Of the 23 consumer catalogers and cataloger/retailers tracked by Catalog Age, 15-or 65%-reported either a drop in third-quarter income or a net loss for the quarter. This is a significant increase from 1997’s third quarter, when 46% of consumer catalogers and cataloger/retailers reported losses or income declines.
For some catalogers, the red ink reflects one-time charges. Minnetonka, MN-based general merchandiser Fingerhut Cos., for instance, lost $15.1 million for the quarter after reporting $23.8 million in after-tax nonrecurring charges, such as the write-off of unused space in its Utah distribution center and a $7.1 million charge related to debt retirement.
“We’ve seen a lot of financial housecleaning among catalogers during the third quarter, and that’s been common over the past few years,” says Nick Holland, managing director of Boston-based investment firm Ulin & Holland. “To the extent that the publicly traded companies have to control their reporting of losses, it’s better to have these charges flow through a weak quarter, such as the third quarter, than to have them spoil a profitable quarter, such as the fourth quarter.”
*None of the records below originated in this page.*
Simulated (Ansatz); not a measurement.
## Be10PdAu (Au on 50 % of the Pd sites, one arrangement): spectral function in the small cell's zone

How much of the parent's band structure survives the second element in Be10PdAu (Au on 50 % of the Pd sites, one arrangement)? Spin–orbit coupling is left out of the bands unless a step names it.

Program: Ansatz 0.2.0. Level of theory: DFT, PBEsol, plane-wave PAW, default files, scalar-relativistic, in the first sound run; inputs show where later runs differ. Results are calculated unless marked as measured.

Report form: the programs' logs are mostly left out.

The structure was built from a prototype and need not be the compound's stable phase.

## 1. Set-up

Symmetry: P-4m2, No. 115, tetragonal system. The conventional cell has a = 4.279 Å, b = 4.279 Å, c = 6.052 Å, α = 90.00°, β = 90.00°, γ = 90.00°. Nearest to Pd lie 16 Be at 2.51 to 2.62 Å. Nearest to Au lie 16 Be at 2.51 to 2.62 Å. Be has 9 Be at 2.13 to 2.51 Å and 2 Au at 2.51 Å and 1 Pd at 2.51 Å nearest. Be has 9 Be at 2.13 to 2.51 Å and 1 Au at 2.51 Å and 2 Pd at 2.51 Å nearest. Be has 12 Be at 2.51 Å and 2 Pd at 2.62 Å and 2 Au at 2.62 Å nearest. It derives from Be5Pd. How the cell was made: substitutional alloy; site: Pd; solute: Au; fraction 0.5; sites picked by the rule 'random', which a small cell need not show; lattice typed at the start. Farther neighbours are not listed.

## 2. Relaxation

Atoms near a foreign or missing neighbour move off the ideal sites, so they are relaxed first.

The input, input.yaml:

Lands’ End’s $3.4 million after-tax charge “in unrealized losses resulting from the strengthening of the yen against the U.S. dollar” accounted for some of its 96% plunge in third-quarter income, to $347,000 from $8.2 million last year. But weak outerwear sales resulting from the unseasonably mild fall that hit much of the country and lackluster interest in apparel overall (see “Apparel in peril,” page 5) also hurt the Dodgeville, WI-based cataloger. Revenue rose less than 2%, to $322.4 million, despite increased mailings.
Likewise, sales growth fell short of circulation increases at Rye, NY-based Lillian Vernon. Although the gift cataloger boosted circulation 16%, sales rose less than 6%, to $39.4 million. The result: Lillian Vernon’s third-quarter net loss (exacerbated by increased printing and mailing costs) soared 401%, to $1.9 million.
What losses? But the quarter was not without its success stories. Wine and spirits cataloger Geerlings & Wade, for one, had reason to crack open the bubbly. Although third-quarter revenue fell 3%, to $7.0 million, the Canton, MA-based company increased net income 91%, to $220,000. President/CEO Jay Essa attributes the gains to “higher margins and better efficiencies, such as cutting down on our marketing and operational costs.”
And housewares cataloger/retailer Williams-Sonoma enjoyed a 54% leap in net income, to nearly $5.0 million. While overall revenue for the San Francisco-based company, which includes cataloger/retailers Pottery Barn and Hold Everything, rose 18%, to $241.3 million, catalog sales climbed 20%, to $88.1 million, on a circulation increase of less than 4%.